Will the ‘BIC’ Affect QLAC Sales?

We're talking about the DOL's proposed Best Interest Contract exemption and sales of Qualified Longevity Annuity Contracts. "Most firms will just pass on this uncertainty and risk," said Caleb Callahan, chief operating officer of ValMark Securities.

Is an element of the DOL fiduciary proposal at odds with the Treasury Department’s QLAC provision? During the House Finance Committee hearing on the DOL proposal earlier this month and in written testimony, a financial services industry executive suggested that it is.
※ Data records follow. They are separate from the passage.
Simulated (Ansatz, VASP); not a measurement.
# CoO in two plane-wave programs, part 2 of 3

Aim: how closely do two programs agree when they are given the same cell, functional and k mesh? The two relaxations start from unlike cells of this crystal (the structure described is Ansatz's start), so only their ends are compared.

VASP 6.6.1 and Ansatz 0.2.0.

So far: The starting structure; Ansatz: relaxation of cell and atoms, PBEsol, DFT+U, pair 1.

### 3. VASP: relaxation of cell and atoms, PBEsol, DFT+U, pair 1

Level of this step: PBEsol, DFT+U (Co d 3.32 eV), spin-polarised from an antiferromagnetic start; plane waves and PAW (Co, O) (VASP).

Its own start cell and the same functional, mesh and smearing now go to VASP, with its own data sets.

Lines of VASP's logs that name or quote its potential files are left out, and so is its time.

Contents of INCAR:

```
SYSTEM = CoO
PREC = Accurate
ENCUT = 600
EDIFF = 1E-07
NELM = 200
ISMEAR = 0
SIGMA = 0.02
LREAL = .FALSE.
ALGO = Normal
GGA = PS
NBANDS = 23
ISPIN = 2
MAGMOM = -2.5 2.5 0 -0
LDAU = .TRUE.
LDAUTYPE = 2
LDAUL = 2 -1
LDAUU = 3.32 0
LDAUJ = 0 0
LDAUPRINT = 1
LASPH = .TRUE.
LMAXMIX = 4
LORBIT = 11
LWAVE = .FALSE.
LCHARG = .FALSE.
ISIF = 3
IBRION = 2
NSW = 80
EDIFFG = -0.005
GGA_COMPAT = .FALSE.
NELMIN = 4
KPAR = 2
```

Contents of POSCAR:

Caleb Callahan, chief operating officer (below right) at ValMark Securities in Akron, Ohio, argued that the DOL’s proposed amendment to “PTE [Prohibited Transaction Exemption] 84-24” contains language that would discourage his firm and other firms from selling Qualifying Longevity Annuity Contracts to IRA owners because it raises questions of fiduciary liability. He says that the amendment leaves open the possible interpretation that sellers of QLACs might have to meet the new “BIC” (Best Interest Contract) exemption, which involves pledging to act purely in a client’s best interest.

“The DOL proposed rule would make it difficult, if not impossible, for our business to offer these critical retirement savings products to our clients, contradicting this Treasury Department initiative and sending a conflicting message to Americans,” Callahan wrote in testimony submitted to the DOL. He testified as chairman of the Association of Advanced Life Underwriters’ Retirement Planning Committee.

Reish: QLACs fall under 84-24

QLACs are deferred income annuity contracts (DIAs), sold to IRA owners, whose income payments don’t begin until after the owner reaches age 70½. Before action by the Treasury Department in July 2014, sales of DIAs were problematic because their terms conflicted with rules requiring that distributions from tax-favored accounts begin at age 70½.

The Treasury Department capped QLAC premiums at the lesser of $125,000 or 25% of tax-favored savings, and required that income from a QLAC start by age 85. 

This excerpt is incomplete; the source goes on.